RGRDC

reheatfunq.coverings

Facilities to compute Random Regional R-Disk Coverings (RGRDCs). A RGRDC is a derived product of a global point data set (e.g. a global heat flow database). The covering consists of sequentially generated disks of a radius R randomly distributed over Earth under the constraint that

  1. From the set of points within the disk, no two points are closer than the minimum distance dmin from each other.

  2. No data point is part of a previous disk.

  3. The disk center is not contained within an optional exclusion polygon that represents a region of interest for local analysis.

  4. There are more than a minimum number of points remaining in the disk.

The function random_global_R_disk_coverings() computes RGRDCs. It operates by iteratively drawing random disk centers on the sphere and testing whether all conditions can be met. After a maximum number of disk centers have been drawn, the algorithm terminates. The function is used in the following notebooks:

The function conforming_data_selection() can ensure the dmin criterion within a set of heat flow measurements. It proceeds to resolve conflicts to this criterion by iteratively dropping a random data point of a violating data point pair until no more data point pairs violate the criterion.

The function bootstrap_data_selection() creates a number of such conforming data selections using random decisions for each conflict.


random_global_R_disk_coverings(R, min_points, hf, buffered_poly_xy, proj_str, N=10000, MAX_DRAW=100000, dmin=0.0, seed=982981, used_points=None, a=6378137.0)

Uses rejection sampling to draw a number of exclusive regional distributions.

Parameters:
  • R (float) – Radius R of the RGRDC (in m).
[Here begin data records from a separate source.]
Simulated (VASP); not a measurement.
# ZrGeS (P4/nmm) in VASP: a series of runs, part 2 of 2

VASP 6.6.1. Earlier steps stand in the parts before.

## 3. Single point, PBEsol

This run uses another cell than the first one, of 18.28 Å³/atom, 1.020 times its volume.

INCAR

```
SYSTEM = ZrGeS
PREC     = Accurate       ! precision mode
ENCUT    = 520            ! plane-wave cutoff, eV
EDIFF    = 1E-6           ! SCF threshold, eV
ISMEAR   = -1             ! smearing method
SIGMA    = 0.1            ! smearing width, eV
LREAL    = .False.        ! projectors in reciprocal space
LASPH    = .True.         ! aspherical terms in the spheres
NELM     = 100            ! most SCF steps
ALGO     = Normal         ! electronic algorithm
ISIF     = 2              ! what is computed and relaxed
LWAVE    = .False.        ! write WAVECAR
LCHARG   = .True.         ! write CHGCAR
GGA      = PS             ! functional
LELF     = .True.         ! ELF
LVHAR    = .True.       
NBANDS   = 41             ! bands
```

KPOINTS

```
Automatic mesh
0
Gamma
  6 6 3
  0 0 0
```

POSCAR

  • min_points (int) – Minimum number of points within a distribution after all other conditions are met. If the number of data points is less, the proposed disk is rejected.

  • hf (array_like) – Array of heat flow data points of shape (N,3), where N is the number of data points. The second dimension must contain a tuple (qi,λi,ϕi) for each data point, where qi is the heat flow, λi the longitude in degrees, and ϕi the latitude in degrees.

  • buffered_poly_xy (list[array_like]) – List of polygons which will reject disks if their centers fall within one of the polygons. Each element of the list must be a (M[i],2)-shaped numpy array where M[i] is the number of points composing the i th polygon and the second dimension iterates the coordinates x and y. The coordinates are interpreted within the coordinate system described by the proj_str parameter.

  • proj_str (str) – A PROJ string describing a projected coordinate system within which the polygons supplied in the buffered_poly_xy parameter are interpreted.

  • N (int, optional) – Target number of accepted disks. Might not be reached but can lead to an early exit. The default is high enough that likely MAX_DRAW is saturated before.

  • MAX_DRAW (int, optional) – Maximum number of disk centers to generate. Might not be reached if N is small.

  • dmin (float, optional) – Minimum inter-point distance for the conforming selection criterion (in m).

  • seed (int, optional) – Seed passed to np.random.default_rng().

  • used_points (list[int], optional) – A list of data point indices that can be marked as used a priori.

  • a (float, optional) – Large half axis of the sphere used. This parameter is used for a scipy.spatial.KDTree-based fast data point query before computing geodesic distances between data points.

Returns:

  • valid_points (list) – A list of v centroids of the accepted disks.

  • used_points (set) – A set of all points which are part of an accepted heat flow distribution.

  • distributions (list) – The list of v distributions, each a one-dimensional numpy array of sorted heat flow values.

  • lolas (list) – The list of data point coordinates corresponding to the heat flow data within distributions. Each is a two-dimensional numpy array in which the second dimension iterates a tuple (λ,ϕ) of geographic coordinates.

  • distribution_indices (list) – The list of index lists of the data points used in the distributions. Each is a one-dimensional array of integer indices into the input data set that compose the corresponding entry of distributions. The indices distribution_indices[i] are generally not in the same order as the heat flow values in distributions[i].

conforming_data_selection(const double[:, :] xy, double dmin_m, rng=128)

This methods applies the spatial data filtering technique described in the paper, sub-sampling the data so that the minimum distance remains above dmin_m.

The selection process for non-conforming data pairs is stochastic but reproducible with identical random number generator rng.

Parameters:
  • xy (array_like) – (N,2) array of data points in a projected Euclidean coordinate system (in m).

  • dmin_m (float) – Minimum inter-point distance for the conforming selection criterion (in m).

  • rng (int | numpy.random.Generator) – A seed or random generator to draw from for reproducibility.

Returns:

mask – A mask filtering out non-conforming data points.

Return type:

numpy.ndarray

bootstrap_data_selection(const double[:, ::1] xy, double dmin_m, size_t B, rng=127)

Computes a set of bootstrap samples of heat flow data points conforming to the data selection criterion.

Parameters:
  • xy (array_like) – (N,2) array of data points in a projected Euclidean coordinate system (in m).

  • dmin_m (float) – Minimum inter-point distance for the conforming selection criterion (in m).

  • B (int) – Number of bootstrap samples to draw.

  • rng (int | numpy.random.Generator) – A seed or random generator to draw from for reproducibility.

Returns:

subselections – A list of index arrays. Each index array lists the indices of a conforming data selection within the data array xy. The number of index arrays is at most B. Duplicate data selections are returned only once.

Return type:

list